On multiple narratives and memory repositories

The hegemonic, Eurocentric and patriarchal vision of the world has long been dismantled. The art history we studied in the 20th century has been called into question, precisely because it excludes the multiple narratives that were simultaneously generated from non-Western cultures and geographies. We live in a world that is still hierarchical, but in which, at the same time, there are channels for making peripheral, transversal and diverse voices and views heard. Knowledge is no longer transmitted, but has multiple levels and is generated in a collective and de-hierarchical manner, based on doubt, tensions, contradictions and rereadings.

In this context, museums can no longer be the guardians of the treasures of the past, but rather great archives, repositories of memory (following Walter Benjamin) whose collections change, evolve, emphasize complexity and open up to multiple readings. A good example of this was the exhibition La caja entropica by Francesc Torres at the MNAC, which was based on the museum’s collection, understood as an archive in which it is possible to investigate what has been rejected, what is archived but left aside, in order to offer a portrait of a given moment, as faithful as official history.
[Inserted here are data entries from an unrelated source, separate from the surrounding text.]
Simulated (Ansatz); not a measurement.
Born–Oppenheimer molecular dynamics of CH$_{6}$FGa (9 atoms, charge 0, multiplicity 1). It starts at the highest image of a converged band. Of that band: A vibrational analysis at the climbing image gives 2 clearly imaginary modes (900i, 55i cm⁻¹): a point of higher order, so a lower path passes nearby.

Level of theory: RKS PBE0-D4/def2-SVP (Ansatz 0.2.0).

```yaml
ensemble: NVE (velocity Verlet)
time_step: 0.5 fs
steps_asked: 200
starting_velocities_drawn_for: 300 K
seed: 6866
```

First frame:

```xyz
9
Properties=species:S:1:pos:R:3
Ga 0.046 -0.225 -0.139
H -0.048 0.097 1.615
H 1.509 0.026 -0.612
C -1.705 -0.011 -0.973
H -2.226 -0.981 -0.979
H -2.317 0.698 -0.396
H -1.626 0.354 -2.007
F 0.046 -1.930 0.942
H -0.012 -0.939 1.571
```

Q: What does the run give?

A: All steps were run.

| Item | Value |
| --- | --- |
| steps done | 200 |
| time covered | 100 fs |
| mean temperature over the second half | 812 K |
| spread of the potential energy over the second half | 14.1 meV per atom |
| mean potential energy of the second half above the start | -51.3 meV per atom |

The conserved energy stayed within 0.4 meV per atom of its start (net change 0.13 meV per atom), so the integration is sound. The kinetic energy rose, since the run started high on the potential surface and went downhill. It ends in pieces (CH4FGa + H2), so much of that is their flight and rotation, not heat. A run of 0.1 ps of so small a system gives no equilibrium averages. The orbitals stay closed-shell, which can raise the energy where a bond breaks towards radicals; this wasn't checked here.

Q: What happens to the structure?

The emphasis on critical and peripheral positions, the recovery of forgotten or silenced narratives or rereadings of history, with the consequent creation of new maps, generates new networks of connections based on alternative, multiple and simultaneous narratives, which allow Barcelona to be connected with, for example, Abu Dhabi or Guatemala City. Thus, in the exhibition From Barcelona to Abu Dhabi (co-organised by MACBA and ADMAF, Abu Dhabi) we rediscover the photographs of the Emirati artist Ebtisam Abdul Aziz in which a female figure appears, dressed entirely in black (including the head and face) contorting inside a white ring that prevents her from moving freely, evidencing the conflict and the effort of women in the United Arab Emirates (and in the world, in general) to overcome the social limitations imposed. From Guatemala, Cuerpo sobrevuelto by Nora Pérez photographs women’s bodies that overflow (literally) the restrictions that girdles try to impose by following imposed physical and beauty canons. Completing this peripheral tour, in One Year Women’s Performance. 2015-2016, recently exhibited at the Virreina, Raquel Friera is based on the action of the Taiwanese Tehching Hsieh in which he clocked in every day for a year, in an attempt, naturally unsuccessful, to quantify artistic work. Friera asks a series of women to sign and photograph themselves every time they finish domestic tasks or care for family members, precisely to make them visible.

In short, three examples from geographically distant contexts, which share views and artistic discourses on the role of women in very diverse societies.